Annabelle Binnerts Displays Text Where You’re Expecting an Image
Annabelle Binnerts sees the possibilities of ambiguity. The young Dutch artist has built up a diverse oeuvre in which language is increasingly prominent both as a theme and as a medium. She has a preference for features such as words, shadows and maps, more to function as placeholders than as the items themselves.
In 2015 Annabelle Binnerts (b. 1995) made a book, twenty-eight pages long, but with no words. Each page had only a page number and punctuation marks on it: a sort of constellation of commas and stops. Sometimes there was a very vague suggestion of a story: dialogues marked with quotes; question marks and a little further on an exclamation mark. Binnerts referred to the rest as the silences in the text. The whole thing looks like an extreme attempt at erasing; the book is even titled No title.

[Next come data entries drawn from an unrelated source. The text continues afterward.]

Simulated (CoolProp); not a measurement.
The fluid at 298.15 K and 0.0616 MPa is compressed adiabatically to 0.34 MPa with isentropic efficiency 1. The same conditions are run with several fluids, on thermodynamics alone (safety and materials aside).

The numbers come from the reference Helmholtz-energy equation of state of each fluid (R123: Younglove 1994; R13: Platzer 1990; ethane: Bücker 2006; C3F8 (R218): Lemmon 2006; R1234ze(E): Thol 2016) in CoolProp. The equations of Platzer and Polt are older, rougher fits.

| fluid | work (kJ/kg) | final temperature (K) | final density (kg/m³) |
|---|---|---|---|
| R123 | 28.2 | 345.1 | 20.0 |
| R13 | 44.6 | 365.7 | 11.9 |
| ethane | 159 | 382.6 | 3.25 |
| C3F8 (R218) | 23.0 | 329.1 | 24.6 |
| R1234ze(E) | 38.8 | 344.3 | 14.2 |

In subsequent years several works of art and projects followed in which silence and absence played a key role. Binnerts even made a series of videos under the title Silence videos (2016). She exhibited them during the short intervals of a performance evening, between the applause at the end of one act and that welcoming the next. They were projected onto a piece of white canvas that also played a role in the videos themselves: it kept on bulging in the wind.
Those were small, insignificant events which barely made a sound, but due to the camera, they still expanded to become something that briefly dominated the screen. Then the canvas featured in the film stopped flapping and the canvas on which the film was projected vanished from the stage. Both objects differed radically in function and in the reality in which they were situated, but at the same time there was a resemblance between them, tempting viewers to see them as the same object. That gave it an indeterminate feel: where precisely does the video end and reality begin?
It doesn't say what it says
That doubt is somewhat reminiscent of René Magritte’s The Treachery of Images, better known as ‘This is not a pipe’. The painting became a world-famous reminder that an image is not the object itself. However, that depends on the question of which reality you place that pipe in: outside the canvas, it’s clearly not a pipe, but on canvas it is. Such ambiguity plays an important role in Binnerts’ work. She reveals the difficulties of it but focuses more on the possibilities. In daily life, an ambiguous formulation can cause lack of clarity and even miscommunication, but in a poem, for example, space is created for several layers of meaning. Certainly, in modern and contemporary poetry it’s the rule rather than the exception that you don’t take the text (purely) literally: ‘Have a read, it doesn’t say what it says,’ as Martinus Nijhoff’s famous line goes. Because form and content – or external and internal – are not in one-to-one correspondence, space arises for additional meaning.
© Pauline Niks
When Binnerts applied to art academy, it was to the department of Image and Language. As the name suggests, students receive tuition not only in painting, drawing and photography, for example, but also in creative writing. Image, language and the relationship between them all remain important throughout the course, but the balance or focus may vary from one student to another. Binnerts recalls that one of the students in her year graduated with a novel.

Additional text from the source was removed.